If I could have put into words just how much you meant to me,

would you still have walked away?

I'm curious. ^_^

The memories aren't so painful anymore, I just remember them and smile, nostalgic. It's seeing you that shocks me into remembering that it shouldn't be like this.

And when I don't see you, I hate that too. I seriously am going to end up stalking someone someday lol, I don't handle endings to relationships of any kind well, unless I initiate them.

I think about Jacynta a lot these days, like, this is what it was like with us from her point of view. Analysing the differences and similarities, trying to see if I could really be that cruel.

It makes me feel so sick to see him talking to my sister on Last.fm. It's fair enough, NIN are his favourite band, but still. I want that. I want him to talk to me. About anything.

J (L)

"It's at the point where I should leave you alone,

But we both know that I'm not that strong..."

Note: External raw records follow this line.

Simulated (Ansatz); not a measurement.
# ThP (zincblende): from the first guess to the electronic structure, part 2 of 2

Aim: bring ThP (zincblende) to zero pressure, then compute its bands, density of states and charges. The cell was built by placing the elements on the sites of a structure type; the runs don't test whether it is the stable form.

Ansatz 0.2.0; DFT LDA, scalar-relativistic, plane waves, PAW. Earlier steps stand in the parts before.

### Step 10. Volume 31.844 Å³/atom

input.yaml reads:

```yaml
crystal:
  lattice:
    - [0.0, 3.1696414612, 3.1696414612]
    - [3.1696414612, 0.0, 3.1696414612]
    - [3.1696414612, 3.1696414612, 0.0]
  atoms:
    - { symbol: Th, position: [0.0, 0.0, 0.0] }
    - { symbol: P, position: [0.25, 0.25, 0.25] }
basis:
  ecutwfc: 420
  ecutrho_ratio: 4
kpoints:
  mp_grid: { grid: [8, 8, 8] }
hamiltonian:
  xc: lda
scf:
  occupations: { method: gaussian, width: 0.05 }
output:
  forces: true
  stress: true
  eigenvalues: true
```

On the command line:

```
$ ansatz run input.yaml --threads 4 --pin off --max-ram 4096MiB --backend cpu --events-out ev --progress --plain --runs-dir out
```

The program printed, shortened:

I can't let go, and I'm sorry.

1 comment:

  1. it's still hard for Jacynta to let go, I would know.
    So, I can't tell you to hurry up, even though I know that, if you did, you would be much happier.
    And I can't say that it will all go away, because it may not completely. I hope that all the memories make you smile someday and that when you are old and grey, you can sit there and wonder, "what was it that made it so special?" and not be able to remember why it ended at all.

    that sounds mean, because I know you don't want to forget. But I don't like to see you in so much pain.